The remaining paper is structured into the following sections: Section II briefly introduces the underpinning technologies used in our approach. The reader is introduced to the basic principles behind the DEF, SBVR, MDA and model transformations. Section III describes the whole process of the methodology along with a running example. Section IV presents some related work. The paper ends in Section V with conclusions and future work.

II. Context of the Methodology

A.   Data Excellence Framework (DEF)

The DEF describes the methodology, processes and roles required to generate business value while improving business processes using data quality and BR [6]. DEF is supported by the DEMS platform shown in Fig.1. However, the complexity of the description of the BR due to ambiguities of NL can induce a deviation in the operationalization of the DEF. In the current context, the BR is manually read, disambiguated and converted to DEMS Agent BR format for further operations. The set of BR supporting data quality grows over time and the amount of manual processing becomes huge and time consuming. Thus, our framework supports the DEF with a fully automated process of transforming NL BR to SBVR BR in DEMS (NLP Framework), and afterwards, SBVR BR to Executable BR in DEMS Agent (SBVRtoEXE Framework).

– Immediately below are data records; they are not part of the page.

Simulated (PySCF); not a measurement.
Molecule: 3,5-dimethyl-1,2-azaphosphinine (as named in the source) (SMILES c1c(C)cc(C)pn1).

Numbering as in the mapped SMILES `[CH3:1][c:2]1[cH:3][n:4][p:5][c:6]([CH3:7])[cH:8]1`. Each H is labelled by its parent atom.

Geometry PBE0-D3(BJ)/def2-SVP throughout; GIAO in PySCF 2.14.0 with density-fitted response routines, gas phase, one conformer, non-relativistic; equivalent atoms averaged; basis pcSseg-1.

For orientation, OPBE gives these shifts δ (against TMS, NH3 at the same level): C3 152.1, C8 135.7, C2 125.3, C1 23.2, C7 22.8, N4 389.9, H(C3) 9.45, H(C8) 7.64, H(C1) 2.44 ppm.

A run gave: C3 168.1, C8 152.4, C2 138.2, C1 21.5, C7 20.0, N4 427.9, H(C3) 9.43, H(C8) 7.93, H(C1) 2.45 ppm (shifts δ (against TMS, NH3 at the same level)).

B.   Semantics of Business Vocabulary and Business Rules (SBVR)

Figure 1.

Figure 1. DEMS platform

In the business context, the Object Management Group (OMG) has recently published a new standard called SBVR, which defines a metamodel for developing semantic models of business vocabularies and business rules [1]. SBVR is designed to be used for business purposes by business people, independently of IS design. Its first aim is to allow business vocabularies construction and business rules definitions, enabling their interchange among organizations. The SBVR metamodel is very sophisticated [7], but clearly shows the approach that separates logical formulations from meanings.

  1. SBVR meanings: there are two key constituents of meaning in SBVR [1]:
    1. Business vocabulary: a cohesive set of interconnected concepts (concepts and fact types), which organizations or communities use while talking or writing in the course of doing business.
    2. Business rules: define the structure of business and provide elements of guidance on the actions. The SBVR rules can be of two types:
      • Definitional rules or structural rules are used to define an organization’s setup, e.g. It is necessary that each customer has at least one bank account.
      • Behavioral rules or operative rules express the conduct of an entity, e.g. It is obligatory that each customer can withdraw at most € 300 per day.
  2. SBVR semantic formulations: the SBVR specification document [1] has defined a set of logical formulations (LF) to formulate semantically the NL BR in a structured and consistent manner. LF is an abstract and language independent syntax to represent the meaning of a rule in a set of logic structures so that it can be machine processed. Following are the details about how LF is used to map NL BR into the SBVR metamodel [1]:
    1. Atomic formulation: specifies a fact type in a rule, e.g. “customer has bank account
    2. Instantiation formulation: denotes an instance of a class, e.g. “Silver account” is an Instantiation of the noun concept “bank account
    3. Logical operations: conjunction, disjunction, implication, negation, etc.
    4. Quantifications: state the enumeration of a noun concept or verb concept, e.g. “at least one”, “at most one”, “exactly one”, etc. are used to quantify concepts.
    5. Modal operators: identify the meanings of a logical formulation, e.g. “It is obligatory” or “It is necessary” are used to formulate modality.
  3. SBVR Structured English (SSE): SSE is the concrete syntax documented in SBVR Annex C based on controlled English to textually map SBVR concepts and rules. SBVR specification is itself described using SSE [1]. It should be noted that SBVR is not itself a controlled natural language (CNL) so it is up to each SBVR-implementing language or notation to specify its formal mechanisms [8]. SSE defines four formatting styles, as follows:
    1. Terms: underlined green text applied to noun concepts (currency, bank)
    2. Names: double underlined green text applied to individual concepts (Euro).
    3. Verbs: blue italic text for identifying fact types, which define relationships between concepts. e.g. ‘bank uses currency.
    4. Keywords: orange text used for other linguistic symbols and built-in SBVR concepts used to construct vocabulary definitions and rule statements (it is obligatory that, exactly one, each, some, etc.)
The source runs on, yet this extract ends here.